I'm using this picture as a map: https://upload.wikimedia.org/wikipedia/commons/5/5f/Miller_projection_SW.jpg

Apparently If I use 0, 0 coordinates it marks the correct location. If I give it any other coordinates it's not working. Can the map be the problem or maybe there is an issue with the logic I use?

This:

  var x = (lng - mapSet.leftLong) * (mapSet.imageWidth / (mapSet.rightLong - mapSet.leftLong));
  var y = (mapSet.topLat - lat) * (mapSet.imageHeight / (mapSet.topLat - mapSet.bottomLat));

Assumes a linear x and y transform for both latitude and longitude, but this only occurs for longitude. You can see the different spacings between latitudes in the image you reference.

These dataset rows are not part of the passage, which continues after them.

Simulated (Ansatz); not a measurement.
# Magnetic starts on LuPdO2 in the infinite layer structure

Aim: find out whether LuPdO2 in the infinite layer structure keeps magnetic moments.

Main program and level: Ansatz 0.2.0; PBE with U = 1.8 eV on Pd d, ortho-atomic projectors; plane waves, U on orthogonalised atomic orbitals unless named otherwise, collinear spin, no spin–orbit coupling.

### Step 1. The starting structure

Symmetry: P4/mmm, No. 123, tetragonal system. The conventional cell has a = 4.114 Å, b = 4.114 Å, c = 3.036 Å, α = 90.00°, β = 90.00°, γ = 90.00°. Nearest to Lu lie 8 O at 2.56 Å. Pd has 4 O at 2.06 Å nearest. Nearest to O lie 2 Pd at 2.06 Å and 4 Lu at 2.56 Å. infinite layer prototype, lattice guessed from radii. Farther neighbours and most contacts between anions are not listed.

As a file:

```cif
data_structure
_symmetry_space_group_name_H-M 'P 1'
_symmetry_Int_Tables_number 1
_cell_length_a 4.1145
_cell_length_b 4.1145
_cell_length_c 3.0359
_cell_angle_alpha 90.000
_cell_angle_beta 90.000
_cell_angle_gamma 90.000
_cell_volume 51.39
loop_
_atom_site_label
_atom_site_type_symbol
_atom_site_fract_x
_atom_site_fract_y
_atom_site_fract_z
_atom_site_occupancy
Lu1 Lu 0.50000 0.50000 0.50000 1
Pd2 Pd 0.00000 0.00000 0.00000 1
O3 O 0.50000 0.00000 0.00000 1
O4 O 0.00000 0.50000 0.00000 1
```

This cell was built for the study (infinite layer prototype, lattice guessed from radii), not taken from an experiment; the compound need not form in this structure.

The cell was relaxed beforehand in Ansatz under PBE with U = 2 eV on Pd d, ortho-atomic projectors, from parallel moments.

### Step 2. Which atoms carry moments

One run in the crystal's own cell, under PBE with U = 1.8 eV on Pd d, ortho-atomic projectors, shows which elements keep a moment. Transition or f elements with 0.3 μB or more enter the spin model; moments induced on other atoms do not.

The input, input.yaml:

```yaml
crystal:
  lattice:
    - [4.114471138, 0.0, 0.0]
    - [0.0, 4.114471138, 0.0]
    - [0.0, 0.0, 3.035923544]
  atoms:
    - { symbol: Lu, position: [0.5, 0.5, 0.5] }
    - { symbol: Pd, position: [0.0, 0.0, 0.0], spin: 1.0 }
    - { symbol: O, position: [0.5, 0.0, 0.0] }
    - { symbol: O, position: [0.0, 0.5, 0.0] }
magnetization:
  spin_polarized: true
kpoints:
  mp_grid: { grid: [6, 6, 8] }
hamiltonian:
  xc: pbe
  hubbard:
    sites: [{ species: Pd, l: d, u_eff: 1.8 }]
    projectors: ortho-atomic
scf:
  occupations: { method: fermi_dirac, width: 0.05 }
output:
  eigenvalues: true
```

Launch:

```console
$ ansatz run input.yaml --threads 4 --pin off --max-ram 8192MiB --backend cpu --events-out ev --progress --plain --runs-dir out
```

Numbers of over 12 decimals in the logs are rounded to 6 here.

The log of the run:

Let's go back to your commented out projection and use that as it is correct, but needs scaling and translation:

function millerProjection(lat, lng) {

  // Create sec() function
  function sec(value) {
    return 1/Math.cos(value);
  }

 // Create fucntion to change degree to radians
 function toRadian(value) {
   return value * Math.PI / 180;
 }
 
 lng = toRadian(lng);
 lat = toRadian(lat);

 // Miller Projection
 var x = lng;
 var y = 1.25*Math.log(Math.tan(Math.PI/4+0.4*(lat)));
 
 return [x,y];
 
}

console.log(millerProjection(90,180));
console.log(millerProjection(-90,-180));

The output range for the x axis is -π to + π, and the y axis has a range about 0.733 times that.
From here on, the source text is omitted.